It is my dad’s 36th birthday and I am holding a cardboard box that is moving. He’s on the phone—he’s often on the phone—but the night’s plan has no room for interruptions. My present has begun to open itself.
This is the first living thing that I’ve ever been able to present to anyone, and my hands are shaking when my Dad says, into the phone, “Oh, they got me a kitten.”
Someone names the kitten Pete because that’s what he looks like, and I become absorbed in his habits. I am shocked by the functionality of the litterbox. I learn what “neuter” means.
Pete’s home and mine is on a jagged hill of subdivision houses, so heavy on lifted foundations and skylights that you’d imagine there was a beach nearby. There is no beach nearby. The cliff behind our house, carved out by construction workers only a few years before, overlooks the main stretch of road, named after a civil war battlefield. I spend afternoons watching traffic and rolling rotten vegetables from our garden into the street below. Pete prefers to plunge himself rear-first down the cliff’s edge, feigning panic by wagging his paws, crustacean-like, towards the nearest shrub. He is always very close to landing on his feet.
But we are at our best when we’re indoors, doing what I call “making a picture.” We’ll curl up together next to a pile of laundry we’ve just folded; on the edge of a carpet we’ve vacuumed; or on a couch with neat stacks of bills lined up on the edge. We’ll pretend to sleep and lie in wait for my parents to come home and see us, Pete and me.
We are friends, and we are afraid for each other. Every evening we find one another at the back door, and check to see that we are still Here. I begin reading stories about pioneer children taking their dogs to their one-room schoolhouses and I wonder how I can lobby for a bigger backpack.
And then Pete is gone.
Afternoons go by. My brother and I put up flyers on signposts and my parents start giving each other meaningful looks. On the seventh day, my dad wakes us up early to tell us that he and my mother have found Pete dead on the side of our subdivision’s main road. They’ve buried him. They show us the shovel. I feel hollow and excited. I want the phone to ring and for it to be a celebrity who will have sensed the profoundness of our loss and will offer the kind of weighty condolences that can only come from repeated rehearsals. Both of my parents cry.

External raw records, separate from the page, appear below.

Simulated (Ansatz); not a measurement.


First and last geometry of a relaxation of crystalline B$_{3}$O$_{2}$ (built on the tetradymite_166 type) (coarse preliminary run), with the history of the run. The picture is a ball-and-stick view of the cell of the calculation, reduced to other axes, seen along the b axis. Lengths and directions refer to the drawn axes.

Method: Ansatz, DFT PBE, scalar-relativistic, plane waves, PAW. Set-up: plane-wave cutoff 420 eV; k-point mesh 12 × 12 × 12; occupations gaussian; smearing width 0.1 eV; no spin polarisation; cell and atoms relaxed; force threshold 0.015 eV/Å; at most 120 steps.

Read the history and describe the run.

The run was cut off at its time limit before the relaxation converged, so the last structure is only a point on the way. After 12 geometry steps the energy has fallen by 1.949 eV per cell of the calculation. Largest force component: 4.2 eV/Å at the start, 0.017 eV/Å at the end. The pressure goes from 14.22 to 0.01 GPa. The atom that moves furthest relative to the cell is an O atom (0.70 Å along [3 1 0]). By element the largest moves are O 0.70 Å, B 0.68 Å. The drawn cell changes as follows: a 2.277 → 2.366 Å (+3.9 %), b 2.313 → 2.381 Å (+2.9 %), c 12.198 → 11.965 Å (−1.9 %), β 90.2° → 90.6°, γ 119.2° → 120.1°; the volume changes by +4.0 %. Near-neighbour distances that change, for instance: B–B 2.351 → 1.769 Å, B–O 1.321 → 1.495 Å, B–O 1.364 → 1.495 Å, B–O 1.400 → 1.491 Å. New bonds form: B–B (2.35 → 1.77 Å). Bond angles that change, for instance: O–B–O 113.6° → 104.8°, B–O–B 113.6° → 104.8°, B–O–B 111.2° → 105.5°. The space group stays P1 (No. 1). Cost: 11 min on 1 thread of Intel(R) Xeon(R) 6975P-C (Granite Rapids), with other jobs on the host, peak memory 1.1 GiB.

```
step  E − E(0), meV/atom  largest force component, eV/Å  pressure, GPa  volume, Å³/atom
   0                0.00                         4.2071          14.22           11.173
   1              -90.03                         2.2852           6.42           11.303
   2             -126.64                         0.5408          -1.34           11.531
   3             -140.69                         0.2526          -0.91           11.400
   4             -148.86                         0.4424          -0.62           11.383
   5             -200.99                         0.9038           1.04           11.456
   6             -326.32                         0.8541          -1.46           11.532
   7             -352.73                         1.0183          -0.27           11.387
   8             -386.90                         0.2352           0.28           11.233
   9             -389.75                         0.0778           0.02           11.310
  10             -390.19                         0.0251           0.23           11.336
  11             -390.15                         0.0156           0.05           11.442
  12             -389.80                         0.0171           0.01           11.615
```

After that we have cat years and non-cat years. There’s no cat the year I begin to get a murky sense of something that I can only then see as an irrevocable liability, a big gay cloud on the horizon. When that feeling comes, it makes me think of what Pete must have seen coming. My sense of tragedy is the slow inevitability of a four-door sedan going the residential speed limit into a body that can do nothing to save itself.
And when the thickness of that fear gives way, I’ll listen and hear the thin walls of our house adjust like the shaking of a cardboard box. And it’s then, with no sense of panic aside from a slight trembling in my hands, that I am desperate to allow myself to be given away.